More than n! join orders?

Earlier today I was getting paranoid and thought I had found an error in my “Intro to SQL tuning” paper namely that there were more than n! join orders.

Here is what I said in the paper:

There are many possible join orders.  If the variable n represents the number of tables in your from clause there are n! possible join orders.  So, our example query has 3! = 6 join orders:

sales, products, customers
sales, customers, products
products, customers, sales
products, sales, customers
customers, products, sales
customers, sales, products

I knew that my main point was correct – there are a bunch of possible join orders.  But I wasn’t sure that n! was right.  Take the case of the join order sales, products, customers.  First you join sales and products with sales on the left and products on the right.  But when you join the result with customers does customers have to be on the right side of the resulting join?  Finally, late today I did a test script to show customers on either side of the join but with the same leading hint defining the join order.

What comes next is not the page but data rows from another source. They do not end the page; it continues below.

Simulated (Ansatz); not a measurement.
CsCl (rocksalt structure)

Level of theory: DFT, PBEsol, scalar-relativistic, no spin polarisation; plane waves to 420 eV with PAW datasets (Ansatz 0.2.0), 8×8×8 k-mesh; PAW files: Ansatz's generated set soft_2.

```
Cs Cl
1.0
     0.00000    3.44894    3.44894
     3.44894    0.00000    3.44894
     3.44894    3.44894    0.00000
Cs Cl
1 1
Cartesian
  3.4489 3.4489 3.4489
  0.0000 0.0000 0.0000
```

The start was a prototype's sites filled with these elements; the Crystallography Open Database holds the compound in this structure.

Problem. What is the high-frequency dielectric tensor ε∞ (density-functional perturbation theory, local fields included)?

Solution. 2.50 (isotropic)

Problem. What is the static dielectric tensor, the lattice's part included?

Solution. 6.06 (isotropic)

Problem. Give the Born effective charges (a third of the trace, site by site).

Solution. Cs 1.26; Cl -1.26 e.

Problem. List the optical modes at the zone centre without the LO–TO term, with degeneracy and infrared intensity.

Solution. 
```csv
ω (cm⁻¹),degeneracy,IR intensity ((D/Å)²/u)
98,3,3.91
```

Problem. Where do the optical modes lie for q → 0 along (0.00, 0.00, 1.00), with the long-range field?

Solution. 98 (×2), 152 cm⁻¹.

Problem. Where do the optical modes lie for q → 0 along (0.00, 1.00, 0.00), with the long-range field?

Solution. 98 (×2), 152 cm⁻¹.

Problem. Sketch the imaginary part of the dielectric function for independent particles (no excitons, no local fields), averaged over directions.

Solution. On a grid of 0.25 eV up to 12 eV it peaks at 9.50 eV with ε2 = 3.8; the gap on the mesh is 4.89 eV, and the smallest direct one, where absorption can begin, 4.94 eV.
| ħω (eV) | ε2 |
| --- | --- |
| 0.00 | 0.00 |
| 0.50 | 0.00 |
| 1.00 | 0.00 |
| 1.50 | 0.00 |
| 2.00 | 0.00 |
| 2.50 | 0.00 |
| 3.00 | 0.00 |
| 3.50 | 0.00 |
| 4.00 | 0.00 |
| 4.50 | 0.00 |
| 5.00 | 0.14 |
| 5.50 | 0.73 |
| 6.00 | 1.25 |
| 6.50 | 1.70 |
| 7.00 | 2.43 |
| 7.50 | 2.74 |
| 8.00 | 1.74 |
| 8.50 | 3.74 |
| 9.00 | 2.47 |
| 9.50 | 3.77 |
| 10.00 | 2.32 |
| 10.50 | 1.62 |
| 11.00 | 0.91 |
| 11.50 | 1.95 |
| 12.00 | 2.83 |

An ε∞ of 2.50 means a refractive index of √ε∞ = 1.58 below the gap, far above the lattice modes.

/*+ leading(sales products customers) 
cardinality(customers 1)
cardinality(sales 1000000) 
cardinality(products 1000000) */

-------------------------------------------------
| Id  | Operation           | Name      | Rows  |
-------------------------------------------------
|   0 | SELECT STATEMENT    |           |   250G|
|*  1 |  HASH JOIN          |           |   250G|
|*  2 |   TABLE ACCESS FULL | CUSTOMERS |     1 |
|*  3 |   HASH JOIN         |           |   500G|
|*  4 |    TABLE ACCESS FULL| SALES     |  1000K|
|*  5 |    TABLE ACCESS FULL| PRODUCTS  |  1000K|
-------------------------------------------------

/*+ leading(sales products customers) 
cardinality(customers 1000000) 
cardinality(sales 1) 
cardinality(products 1) */

-------------------------------------------------
| Id  | Operation           | Name      | Rows  |
-------------------------------------------------
|   0 | SELECT STATEMENT    |           |   500K|
|*  1 |  HASH JOIN          |           |   500K|
|*  2 |   HASH JOIN         |           |     1 |
|*  3 |    TABLE ACCESS FULL| SALES     |     1 |
|*  4 |    TABLE ACCESS FULL| PRODUCTS  |     1 |
|*  5 |   TABLE ACCESS FULL | CUSTOMERS |  1000K|
-------------------------------------------------

I used cardinality hints to get customers to go before or after the join of sales and product.  So, I guess the right answer for now is that there are n! ways to list n tables in the from clause in the leading hint.  But there are more than n! execution plans that could result.

– Bobby

Posted in Uncategorized | Leave a comment

Faster commit time with shared servers

This is a follow up to my previous post “Faster commit time with fewer sessions“.  I’ve put together a test case against an HP-UX server running 10.2.0.3 of Oracle that shows commits six times faster with shared servers than with dedicated servers.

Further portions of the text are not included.